It was my idea, renting a limo to drive to the airport, flying everyone to Denver, renting a 37-foot RV with a pair of SideOuts — how cool is that? — and arriving in time for a family reunion in Louisville, Ky. Wouldn’t the relatives be jealous?

For weeks and weeks, I went over maps, plotting the route, making campsite reservations, shopping at REI as if I belonged there, buying freeze-dried Chili Mac With Beef, excited to think how thrilled the family would be when I served it as a surprise somewhere in Iowa.

We were going to roam the heartland, making a point to see the World’s Largest Prairie Dog in Kansas, my way of preparing us for the visit with the wife’s brother, while riding in style in one of the biggest RVs you can find.

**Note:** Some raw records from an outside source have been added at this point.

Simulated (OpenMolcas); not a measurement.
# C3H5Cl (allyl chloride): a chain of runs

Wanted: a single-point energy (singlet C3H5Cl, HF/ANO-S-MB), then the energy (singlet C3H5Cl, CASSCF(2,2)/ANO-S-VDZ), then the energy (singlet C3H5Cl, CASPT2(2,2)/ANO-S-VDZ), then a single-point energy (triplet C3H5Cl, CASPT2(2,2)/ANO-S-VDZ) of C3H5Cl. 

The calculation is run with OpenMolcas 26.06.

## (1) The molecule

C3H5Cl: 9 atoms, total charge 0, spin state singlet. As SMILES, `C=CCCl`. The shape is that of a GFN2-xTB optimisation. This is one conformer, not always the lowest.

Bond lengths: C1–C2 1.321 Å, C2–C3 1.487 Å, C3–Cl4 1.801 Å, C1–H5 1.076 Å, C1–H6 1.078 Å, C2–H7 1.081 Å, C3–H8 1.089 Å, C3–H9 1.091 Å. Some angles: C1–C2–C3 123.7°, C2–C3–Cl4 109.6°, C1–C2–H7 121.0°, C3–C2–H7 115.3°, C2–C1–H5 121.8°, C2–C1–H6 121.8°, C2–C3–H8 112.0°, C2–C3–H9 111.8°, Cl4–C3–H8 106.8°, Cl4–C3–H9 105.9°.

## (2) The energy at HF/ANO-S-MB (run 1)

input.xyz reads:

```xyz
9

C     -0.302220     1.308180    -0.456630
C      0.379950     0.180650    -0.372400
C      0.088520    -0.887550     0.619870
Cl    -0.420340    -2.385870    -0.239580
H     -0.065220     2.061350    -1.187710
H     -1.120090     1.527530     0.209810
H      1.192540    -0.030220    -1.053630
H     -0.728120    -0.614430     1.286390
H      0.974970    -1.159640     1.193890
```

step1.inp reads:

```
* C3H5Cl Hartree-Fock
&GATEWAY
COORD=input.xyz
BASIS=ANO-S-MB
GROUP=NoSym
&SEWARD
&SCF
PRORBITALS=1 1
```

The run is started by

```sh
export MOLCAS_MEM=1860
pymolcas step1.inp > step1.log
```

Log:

But something went terribly wrong, everyone now agrees — at least those who have begun speaking to me again. The only happy moment they can remember about “Dad’s great idea” was the shopping spree at Super Wal-Mart to start the trip.

Type in “RV rental” on the Internet, and in seconds a rolling palace pops up, furnished with couches, beds, stove, TV and refrigerator. For a little more money — and what’s money when a family can be together? — pots, pans and linens are included. Home sweet nightmare. Total package: about $5,000.

When we arrived, one of the RV rental employees walked us through our new home on wheels.

“I have no idea what this button does,” he said, “but I’m sure you’ll figure it out.”

Then he tossed me the keys, which should have prompted a citywide terrorism alert.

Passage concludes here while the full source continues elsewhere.